I add that the veterans eschewed cushions, preferring to endure scorched bottoms for the chance to quickly advance if someone nearby gave up a choice position on the darshan line.

Just another day at the office at Prasanthi Nilayam, "the abode of perfect peace."

There was a low curving wall marking off the temple grounds where darshan took place. People left their footwear along the outside of the wall before proceeding to the grounds; this practice of shoe removal was only done for darshan periods.  

A large sandy area just outside the temple grounds is where the lottery lines formed for the women's side. (I can't recall where the men's side formed their rows.) When there were so many people in the ashram that the lottery area couldn't accommodate them, which happened during festivals, the darshan on the mandir grounds was suspended. Then the large Poornachandra auditorium was opened for darshan; seating there was on a first-come, first-served basis with hordes of volunteers present to maintain order.

The lottery system was simple: as people entered the area after breakfast or the afternoon snack they sat behind the person who'd entered before them. When one line stretched back so far, a volunteer directed the next person entering the area to start a new line.

When all the lines had been established the person sitting at the head of each line drew a chit from a bag held out by a volunteer. The number on the chit showed the order in which the line would proceed onto the temple grounds.

The formation of the darshan rows was split into two -- one formation of rows facing the temple and the other facing the opposite end of the mandir grounds. This arrangement provided the opportunity for two front rows. Thus, it could be hard to tell during the lottery drawing which number on the chit meant a front row seat.

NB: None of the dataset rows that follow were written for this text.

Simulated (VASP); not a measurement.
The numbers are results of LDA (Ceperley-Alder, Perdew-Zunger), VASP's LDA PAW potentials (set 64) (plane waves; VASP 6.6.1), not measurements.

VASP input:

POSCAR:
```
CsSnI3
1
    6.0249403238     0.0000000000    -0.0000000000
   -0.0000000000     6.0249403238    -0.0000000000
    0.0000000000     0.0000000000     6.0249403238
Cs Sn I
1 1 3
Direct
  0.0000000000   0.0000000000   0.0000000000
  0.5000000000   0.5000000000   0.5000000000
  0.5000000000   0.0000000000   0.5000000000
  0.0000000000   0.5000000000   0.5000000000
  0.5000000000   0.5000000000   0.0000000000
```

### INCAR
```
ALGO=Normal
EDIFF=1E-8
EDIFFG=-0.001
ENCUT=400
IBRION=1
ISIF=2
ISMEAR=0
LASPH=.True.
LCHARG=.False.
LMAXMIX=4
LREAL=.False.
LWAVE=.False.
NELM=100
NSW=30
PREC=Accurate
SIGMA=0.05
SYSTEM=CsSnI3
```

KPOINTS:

Only those in Line 1, the first to enter the mandir grounds, were guaranteed a front row seat. This line made up the first row in the formation that faced the opposite end of the grounds. I'll call this formation Block A. Much else depended on the number of people in the ashram on that day and how long the lottery lines were. When the crowd was small, sometimes people on the Number 2 line hit it lucky and got to sit in the first row in Block A if there was still enough space in the front row to accommodate a few more people.

When the first formation filled up, the line with the next number got to form a first row in the formation facing the temple -- Block B. And so it went until the Block B formation filled up. Then everyone settled down to wait for Sai Baha to emerge from the temple.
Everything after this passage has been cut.